Sylvain Wallez wrote:
Antonio Gallardo wrote:
Sylvain Wallez dijo:
Not a problem, since <wb:assert> is just a particular implementation of
Validator. So what about :
<wb:validate>
<wb:auto-validate-using-business-model/>
</wb:validate>
Hmm. At the first look it is great for people starting writing from now the beans! But, ... :(
I see a problem:
think in people that has already to many Beans? (This is not my case, but I think about other adopters that already had a good implemented Business model and what to use it with Cocoon).
Also other problem is that we will force people to write the validationXXX()?, verificationXXX?, checkXXX()? or checkDirtyXXX() function in a defined style. This sometimes is not good. The Modular database implementation require to write database sequences in a defined style. If you already has a database this is not easy to rewrite it to make use of the modular database style.
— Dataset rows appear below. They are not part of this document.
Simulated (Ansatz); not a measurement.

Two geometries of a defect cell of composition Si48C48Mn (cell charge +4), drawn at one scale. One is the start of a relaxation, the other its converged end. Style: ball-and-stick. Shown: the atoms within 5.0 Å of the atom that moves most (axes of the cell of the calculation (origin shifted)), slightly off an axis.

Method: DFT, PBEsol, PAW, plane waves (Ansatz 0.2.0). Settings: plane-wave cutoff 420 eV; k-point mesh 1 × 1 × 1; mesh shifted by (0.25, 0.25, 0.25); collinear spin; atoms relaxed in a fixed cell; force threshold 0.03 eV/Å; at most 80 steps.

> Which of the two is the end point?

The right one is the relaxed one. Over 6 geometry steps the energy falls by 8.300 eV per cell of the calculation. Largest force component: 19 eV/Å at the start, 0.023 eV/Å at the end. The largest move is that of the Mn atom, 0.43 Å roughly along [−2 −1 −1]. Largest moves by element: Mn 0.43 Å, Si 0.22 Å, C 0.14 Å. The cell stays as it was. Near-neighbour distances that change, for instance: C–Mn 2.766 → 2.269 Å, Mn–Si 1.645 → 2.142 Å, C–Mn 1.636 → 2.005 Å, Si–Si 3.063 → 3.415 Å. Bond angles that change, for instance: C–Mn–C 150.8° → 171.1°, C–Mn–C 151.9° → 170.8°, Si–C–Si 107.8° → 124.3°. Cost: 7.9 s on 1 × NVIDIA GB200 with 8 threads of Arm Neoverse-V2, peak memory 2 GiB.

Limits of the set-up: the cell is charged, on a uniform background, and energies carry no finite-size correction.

I am not trying to find or create a hair in the good taste soup. This are
only random thought. :)
I think you missed the real meaning of my post : since validators are pluggable, you can write you own and do whatever you want in it !
Cocoon should provide the most useful and generic implementations, but it does not lock with the provides implementations.
Sylvain
yep, totally agree here
that is what I meant when writing to Carsten about this kind of validation being dependend on the business object model (this is where I use the word 'arbitrary' so often)
since:
woody cannot impose a validation pattern on the business model
and the business model can't impose a validation pattern upon woody
(with validation pattern I mean: methodnames but also return-types or exception behavior)
conclusion:
you will need to hook this up yourself, but of course: woody will provide the hooks!